Recently, the Investor Responsibility Research Center Institute (IRRCi) published a follow-up to its initial 2012 study on "controlled" companies, entitled "Controlled Companies in the Standard & Poor's 1500: A Follow-up Review of Performance & Risk."  A "controlled" company is one in which more than 50% of the voting power for the election of directors is held by an individual, a group or another company (Nasdaq Equity Rule 5615(c)(1) and NYSE Listed Company Manual §303A.00).  The follow-up study analyzes the long-term performance and risk profiles of controlled companies in the S&P 1500 Composite Index as of July 31, 2015.  Some key findings include:

  • The number of controlled companies in the S&P 1500 decreased by 8% between 2012 and 2015.
  • Nearly 70% of controlled companies operated in one of three sectors: Consumer Discretionary (40%), Industrials (16.2%) and Consumer Staples (12.4%).
  • From 2005 to 2015, the average market cap of controlled companies increased from $8.3 billion to $20.6 billion.
  • Controlled companies with multiple classes of stock underperformed compared to non-controlled companies with respect to total shareholder returns, revenue growth, return on equity and dividend payout rations.  However, controlled companies outperformed non-controlled companies with respect to return on assets.
  • Director tenures at controlled companies were longer than at non-controlled companies.  The proportion of controlled companies where board members averaged at least 15 years of board service was more than 17% higher than at non-controlled companies.  Almost 80% of controlled companies also had no new nominees on their boards – roughly 10% higher than at non-controlled companies.
  • Women and minority directors were less common at controlled companies compared to non-controlled companies.
  • A lower proportion of board members had financial expertise at controlled companies compared with non-controlled companies.
  • Average CEO pay at controlled companies with a multi-class capital structure was three times higher (by approximately $7.2 million) than at single-class controlled companies and was more than 40% higher (by approximately $3.3 million) than at non-controlled companies.
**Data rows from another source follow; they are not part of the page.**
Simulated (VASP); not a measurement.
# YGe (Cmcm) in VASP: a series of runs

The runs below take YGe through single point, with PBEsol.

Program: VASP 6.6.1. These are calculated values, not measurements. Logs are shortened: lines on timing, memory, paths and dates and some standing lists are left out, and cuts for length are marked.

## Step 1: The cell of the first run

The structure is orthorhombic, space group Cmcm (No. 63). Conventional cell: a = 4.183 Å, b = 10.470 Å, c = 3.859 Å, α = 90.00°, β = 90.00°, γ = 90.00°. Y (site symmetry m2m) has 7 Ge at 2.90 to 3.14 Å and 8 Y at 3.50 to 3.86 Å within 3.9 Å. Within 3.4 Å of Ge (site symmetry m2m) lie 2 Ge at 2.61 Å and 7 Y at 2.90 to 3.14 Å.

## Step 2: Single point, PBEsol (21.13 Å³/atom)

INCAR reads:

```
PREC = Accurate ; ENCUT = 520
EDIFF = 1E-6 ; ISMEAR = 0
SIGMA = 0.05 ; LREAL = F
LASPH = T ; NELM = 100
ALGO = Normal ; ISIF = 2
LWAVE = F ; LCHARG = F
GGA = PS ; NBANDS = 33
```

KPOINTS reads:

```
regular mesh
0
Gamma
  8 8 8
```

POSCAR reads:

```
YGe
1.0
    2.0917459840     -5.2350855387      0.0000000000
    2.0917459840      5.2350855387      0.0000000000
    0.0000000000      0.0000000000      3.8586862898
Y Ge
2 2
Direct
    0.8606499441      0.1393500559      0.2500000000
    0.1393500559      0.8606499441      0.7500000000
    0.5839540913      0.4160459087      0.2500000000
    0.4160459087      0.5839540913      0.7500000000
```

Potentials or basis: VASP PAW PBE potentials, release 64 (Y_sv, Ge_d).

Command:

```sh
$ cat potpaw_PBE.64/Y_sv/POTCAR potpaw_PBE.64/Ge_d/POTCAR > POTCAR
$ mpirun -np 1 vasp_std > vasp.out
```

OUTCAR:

The follow-up study references our recent survey of 580 emerging growth companies ("EGCs") that completed IPOs between 2013 and 2015, entitled "Getting the Measure of EGC Corporate Governance Practices: A Survey and Related Resources."  The follow-up study found that IPOs of companies with multiple classes of voting stock has increased in absolute numbers but declined in percentage terms over the study period (2012-2015) and that the size of these offerings has soared and, as such, investors' market exposure to their potential risks appears to be rising.  In contrast, our EGC survey found that the percentage of EGC IPOs involving controlled companies declined slightly in 2015 (16.9%) compared to the period between 2013 and 2014 (17.1%) and the percentage of EGC IPOs involving multi-class capital structures increased in 2015 (18.1%) compared to the period between 2013 and 2014 (13.8%).  In addition, the existence of a multi-class capital structure does not necessarily mean by itself that a company is controlled.  There are other trends among EGCs (including controlled and non-controlled companies) that are generally beneficial for shareholders, such as a decrease in "super majority" shareholder voting provisions (71% in 2015 compared to 75% in 2013-2014), a decrease in provisions permitting shareholder action by written consent (25% in 2015 compared to 51% in 2013-2104), and an increase in separation of the CEO and Chairman positions (67% in 2015 compared to 60% in 2013-2104).

The IRRCi follow-up study is available at: http://irrcinstitute.org/wp-content/uploads/2016/03/Controlled-Companies-IRRCI-2015-FINAL-3-16-16.pdf.

Our EGC survey is available at: http://media.mofo.com/docs/pdf/150507-EGC-Survey/#?page=0.

Because of the generality of this update, the information provided herein may not be applicable in all situations and should not be acted upon without specific legal advice based on particular situations.